Binomial Distributions

A statistical experiment often consists of a repeated number of trials, and the presence or absence of some characteristic is observed at each trial. The presence of the characteristic is generically called a "success". Let the discrete random variable $X$ represent the number of "successes". Then $X$ has a binomial distribution when the following four properties are satisfied.

There are two possible outcomes for each trial, "success" and "failure".
The probability of a success is constant.
The trials are independent.
The number of trials is fixed.

A very great many situations meet the requirements for using the binomial distribution.

The Formulas

In a binomial distribution, if $n$ is the number of trials, $p$ is the probability of a success, and $x$ is the number of successes, then the following formulas apply.

\begin{align} P(x) &=\left( {}_n C_x \right) p^x (1-p)^{n-x} \\ M(t) &= \left[pe^t + 1 - p \right]^n \\ E(X) &= np \\ Var(X) &= np(1-p) \end{align}

Rolling Several Dice

In the game of dice basketball, a player rolls eight dice. What is the probability that five of the dice are fours? How many fours should we expect, and what is the standard deviation for the number of fours?

Since we are interested in "fours", then a success is a four. There are two outcomes on each die, namely "fours" and "not fours". The probability of a success is $p=\dfrac16$, and is constant. There are eight trials in this experiment, so $n=8$, and the trials are independent. Therefore all of the conditions for using the binomial distribution have been met.

To determine the probability that five of the dice are fours, we use $x=5$. This gives $P(X=5) = \left( {}_8 C_5 \right) \left(\dfrac16\right)^5 \left(\dfrac56\right)^3 = \dfrac{7000}{1679616} \approx 0.0042$. The expected value is $E(X) = 8\left(\dfrac16\right) = \dfrac43 \approx 1.3333$ fours, and the standard deviation is $\sigma = \sqrt{ 8\left(\dfrac16\right)\left(\dfrac56\right)} = \dfrac{\sqrt{10}}{3} \approx 1.0541$ fours.
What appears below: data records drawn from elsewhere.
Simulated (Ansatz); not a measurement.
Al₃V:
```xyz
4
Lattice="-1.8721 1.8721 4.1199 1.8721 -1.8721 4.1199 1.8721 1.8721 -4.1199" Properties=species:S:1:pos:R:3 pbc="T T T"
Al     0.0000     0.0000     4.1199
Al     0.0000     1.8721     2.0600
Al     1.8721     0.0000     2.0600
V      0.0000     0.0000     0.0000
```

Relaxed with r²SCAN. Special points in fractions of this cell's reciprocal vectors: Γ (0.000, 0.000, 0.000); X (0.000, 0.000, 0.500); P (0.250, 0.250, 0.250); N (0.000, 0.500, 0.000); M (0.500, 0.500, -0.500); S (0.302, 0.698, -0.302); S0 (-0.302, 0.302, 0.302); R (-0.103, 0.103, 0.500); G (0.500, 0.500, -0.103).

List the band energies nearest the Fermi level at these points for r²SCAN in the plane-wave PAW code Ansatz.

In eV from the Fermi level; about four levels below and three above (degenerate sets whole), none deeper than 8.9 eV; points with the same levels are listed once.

Selecting With Replacement

A bag of 20 jellybeans includes 9 red, 5 green, 4 yellow, and 2 orange jellybeans. Seven jellybeans are selected with replacement. Find the probability that three of the seven are red. What is the expected number of red jellybeans, and the standard deviation?

A success is a red jellybean, and the other outcome is "not red". The probability of a success is $p=\dfrac{9}{20}=0.45$, and is constant. There are seven trials, so $n=7$. The trials are independent, since the selections are being done with replacement. Therefore, all of the binomial conditions have been met.

To obtain three red jellybeans, we let $x=3$. Then $P(X=3) = \left( {}_7 C_3 \right) \left(0.45\right)^3 \left(0.55\right)^4 \approx 0.2918$. The expected value is $E(X) = 7(0.45) = 3.15$ jellybeans, and the standard deviation is $\sigma = \sqrt{ 7 (0.45)(0.55)} \approx 1.3162$ jellybeans.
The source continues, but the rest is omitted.